A multi-academy trust will keep fighting to give pupils who attended its own primaries priority admission to its flagship west London secondary, despite legal setbacks.

Aspirations Academies Trust has lost its court bid to maintain a controversial admissions policy that labelled two of its own primary academies as “feeders” for Rivers Academy in Feltham.

Earlier this year, a judicial review upheld a ruling made by the Office of the Schools Adjudicator, that decided that allowing AAT to name its own primaries as feeders was “unfair on the other local schools” due to the distance of the next nearest secondary.

Rivers Academy is not allowed prioritise the admission of pupils from Oriel and Oak Hill primary schools for its year 7 intake in 2017 or 2018.

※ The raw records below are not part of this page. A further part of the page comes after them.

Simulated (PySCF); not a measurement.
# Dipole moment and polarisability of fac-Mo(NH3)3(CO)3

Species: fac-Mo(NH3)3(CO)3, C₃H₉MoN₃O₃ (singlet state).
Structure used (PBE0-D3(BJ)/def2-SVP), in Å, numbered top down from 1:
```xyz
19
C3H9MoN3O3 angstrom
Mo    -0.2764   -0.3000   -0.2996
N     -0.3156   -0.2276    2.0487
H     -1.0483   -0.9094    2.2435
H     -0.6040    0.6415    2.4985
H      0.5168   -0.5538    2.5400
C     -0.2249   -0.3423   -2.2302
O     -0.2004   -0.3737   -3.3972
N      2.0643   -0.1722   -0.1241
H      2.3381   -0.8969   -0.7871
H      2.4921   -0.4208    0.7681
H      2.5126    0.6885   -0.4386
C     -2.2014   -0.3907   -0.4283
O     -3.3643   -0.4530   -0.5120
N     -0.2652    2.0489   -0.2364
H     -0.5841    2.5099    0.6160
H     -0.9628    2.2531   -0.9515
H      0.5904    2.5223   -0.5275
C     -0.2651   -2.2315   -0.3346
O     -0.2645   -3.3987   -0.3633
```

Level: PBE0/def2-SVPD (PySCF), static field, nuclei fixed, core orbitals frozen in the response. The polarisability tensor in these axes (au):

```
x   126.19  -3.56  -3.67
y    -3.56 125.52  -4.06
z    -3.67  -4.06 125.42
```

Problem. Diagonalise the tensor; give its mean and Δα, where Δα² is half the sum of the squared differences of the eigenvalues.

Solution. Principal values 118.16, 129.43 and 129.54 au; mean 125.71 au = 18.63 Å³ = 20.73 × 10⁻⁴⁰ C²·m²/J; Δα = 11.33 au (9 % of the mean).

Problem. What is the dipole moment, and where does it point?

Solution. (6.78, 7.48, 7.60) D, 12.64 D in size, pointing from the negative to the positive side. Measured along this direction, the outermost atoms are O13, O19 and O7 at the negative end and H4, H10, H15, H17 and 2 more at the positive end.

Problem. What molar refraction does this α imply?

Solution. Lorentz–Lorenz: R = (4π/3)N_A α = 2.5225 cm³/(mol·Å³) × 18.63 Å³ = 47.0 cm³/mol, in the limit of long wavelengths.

It makes great educational sense and it also provides parents with a certainty of a place at secondary without worry

However, Steve Kenning, the chief executive of the trust, has not yet admitted defeat, and has announced that parents will be consulted again about reintroducing the policy, stressing that all-through education is “very important to the trust”.

“Our schools work in districts with a couple of primaries feeding a secondary,” he told Schools Week. “Staff work across phases and there is continuity between key stage 2 and 3.”

Complaints about Rivers Academy’s admissions policy first arose in August 2015, when parents and the local authority raised concerns with the OSA that preference was being given to pupils from Oriel and Oak Hill primaries over other schools in the area, on the grounds they were within the same academy chain.

At the time the adjudicator agreed with the complainants, and said that simply being a member of the same trust was not a “sufficient reason” to name a school as a feeder school.

Pupils, it said, would be “unreasonably disadvantaged” by the two trust primaries acting as feeder schools over others with historic and geographic links to Rivers.

The trust managed to overturn the initial ruling at judicial review last year, but was forced to launch a second legal challenge after the OSA ruled against them for a second time.

It lost that second judicial review earlier this year, and the secondary is not now permitted include the Aspirations Academies Trust primaries as feeder schools in the admissions criteria for its year 7 intake in 2017 and 2018.

Steve Kenning

Kenning has now told Schools Week that another consultation will take place, and that the trust would continue to press the issue.

“We will continue to consult in the future on giving priority in admissions to students in our primaries as it makes great educational sense and it also provides parents with a certainty of a place at secondary without worry,” he said.

Campaigners fear that the case could set a precedent as the government pushes for more schools to become academies.

In her latest annual report, chief schools adjudicator Shan Scott noted that “more objections this year have referred to the naming of feeder schools”, in particular the “increasing trend for secondary schools in multi-academy trusts to name all primary schools in the same MAT as feeder schools”.

She wants the DfE to issue guidance to admission authorities on “how to maximise the benefits of feeder schools in terms of continuity of education and shared work across schools” and to help avoid “unfairness to other local children”.

There are also questions over whether the government will proceed with a review of the admissions system that was promised in the Conservative Party’s general election manifesto.

In response to a written question on the issue in June, schools minister Nick Gibb simply said his department would “routinely keep the admissions system under review”.